Yes, creative work needs structure, purpose and intention. And it needs room to breathe, play and delight at the same time. I’m learning to embrace the discipline of making myself actually sit down to do the work and rejoice in the ability I have to do so. It takes both.
Finding the words I want to convey feels like when I was a child wading through mountain streams looking for salamanders. Those quick-footed amphibians had a nearly magical ability to disappear into the mud no matter how carefully you try to capture them. But that didn’t stop me from trying.
It’s the same with trying to land on the right words.
I’ll delicately sift through my thoughts, experiences and emotions, trying to unearth a few cohesive lines and paragraphs. If I get impatient, everything muddies, the words wink out of sight and I have to start all over again.
Catching salamanders is all about moving slowly, paying attention and not minding when your hands get dirty. Instructions are as follows: “find a shady, shallow part of the creek with movement (put not too much movement), take your shoes off and step in. It’ll be freezing at first but your body won’t mind, seeing how blazing hot it is outside. Start by kneeling down so your butt is in the swirling current and your face is near the emerald-gold surface of the water. Now slowly, slowly, lift up large rocks within your arms reach and pay attention.”
Where I grew up, salamanders were the exact hue of the creek bed—mottled brown mixed with dull green, i.e, the color of mud. They’re so well camouflaged, you almost never spot them unless you're completely still and they aren’t. Even then, most of the time what you see is decaying leaves or some backwards darting crawdad swirling through the current. But if you look closely and move slowly, occasionally you’ll get what you’re there for.
Writing can be a tedious process. You have to sit down and stay put. You have to ease into the uncomfortable current of your own thoughts. And, more often than not you have to squat there and keep lifting rocks writing until something miraculous emerges.
Then, there’s the business of actually catching the critters. They’re impossibly fast and slicker than an oiled hog. The stream is their home turf, their fortress. And here you are, this bumbling giant squinting in sunlight bouncing off the amber ripples trying to outsmart a creek dweller who is practically the creek embodied.

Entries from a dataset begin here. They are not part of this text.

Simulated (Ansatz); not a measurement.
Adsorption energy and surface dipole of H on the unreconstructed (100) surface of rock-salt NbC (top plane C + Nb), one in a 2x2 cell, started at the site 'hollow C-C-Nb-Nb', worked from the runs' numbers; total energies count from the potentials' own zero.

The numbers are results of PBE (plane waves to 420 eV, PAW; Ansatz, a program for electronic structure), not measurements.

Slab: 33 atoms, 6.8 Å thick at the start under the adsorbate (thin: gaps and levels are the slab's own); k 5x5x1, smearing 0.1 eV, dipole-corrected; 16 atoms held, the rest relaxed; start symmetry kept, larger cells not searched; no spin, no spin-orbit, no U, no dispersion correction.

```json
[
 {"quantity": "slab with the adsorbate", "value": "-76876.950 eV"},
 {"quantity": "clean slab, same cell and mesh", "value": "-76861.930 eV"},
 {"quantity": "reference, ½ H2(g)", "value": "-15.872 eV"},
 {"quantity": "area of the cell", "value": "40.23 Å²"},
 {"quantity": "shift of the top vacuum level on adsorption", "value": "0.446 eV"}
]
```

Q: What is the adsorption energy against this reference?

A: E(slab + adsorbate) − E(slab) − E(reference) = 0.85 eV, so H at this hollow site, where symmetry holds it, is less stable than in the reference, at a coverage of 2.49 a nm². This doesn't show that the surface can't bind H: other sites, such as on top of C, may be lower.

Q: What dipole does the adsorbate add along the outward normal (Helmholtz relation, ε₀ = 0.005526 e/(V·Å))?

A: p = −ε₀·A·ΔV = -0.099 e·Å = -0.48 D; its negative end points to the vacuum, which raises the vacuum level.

Writing out what I’m feeling in a way that impacts others feels a lot like bumbling around trying to hold on to my elusive creativity. Anyone else?
But usually, if I stick it out, something will emerge. I unearth a sentence here, a paragraph there, pretty soon a whole essay strings together. I stop to admire my work (at this point it doesn’t even feel like mine). Where’d you come from? I think.
Sometimes my writing feels like a beautiful thing I stuck around longer than everyone else to discover. Maybe that’s what makes a good salamander catcher..er…writer. You just choose to sit in the creek longer than everyone else.
But why? What keeps me returning here, to the cold reality of a blank page and blinking cursor? Why do all this work for such a small gain?
To those questions, I pose a return one: have you ever spent an afternoon catching salamanders? It’s glorious.
Bare feet. Water encasing moss covered stones in polished eddies and bubbling swirls like living glass. Light filtering through dancing laurels and rigid oaks. Leaves turned temporary boats that sail over tiny kingdoms of minnows, crawfish and salamander coves. Flat stones turned sunny-side-up and there! A flash of a speckled brown tail, your hand darting quickly, but gently, into the water to scoop her up. And suddenly curling in your palm is the black-eyed child of the creek bed. You admire her, both of you breathing together for heartbeat, before you submerge your hand back into the current and she flicks back into the water so quick you wonder if she was ever really there.
Catching salamanders is less about how many you get and more about being present with things worth paying attention to; the mundane, the ephemeral, the sacred dust of living. If you’re a writer—or a creative of any kind for that matter—you understand what I mean.
Or, you want to.
Because if we learn to be present, we can bear witness. And if we can bear witness, we’ll have stories to tell—with our words, with our photography, with with our art.
But no one ever caught a salamander without first paying attention.
What can you be present for today? Even if you don’t catch what you’re looking for, you can sit awhile with something beautiful, something worthy, something miraculous. Maybe you’ll get the chance to hold a story in your hand.
I don’t know what creative “thing” you feel led to make time for in your life. Maybe it’s not something most would call needful or profitable. Maybe it’s just something God gave you to delight in and worship Him while you’re doing it. And I’m willing to bet you’re reading this and thinking of it right now.
Perhaps today is the day you spend some time trying to catch your own salamander.
Go for it. I dare you.
I grew up in Appalachia, too, and would you believe? I’ve never even tried to catch a salamander. But this example speaks deep to my heart of what’s actually going on…. Searching for beauty that, most of the time? is elusive. Thank you for this!
Lately especially, writing has felt like trying and knowing I didn’t get it and coming back and showing up over and over until finally there’s something there. This is a fabulous metaphor that I won’t forget. Thanks for ushering us into 2023 with this.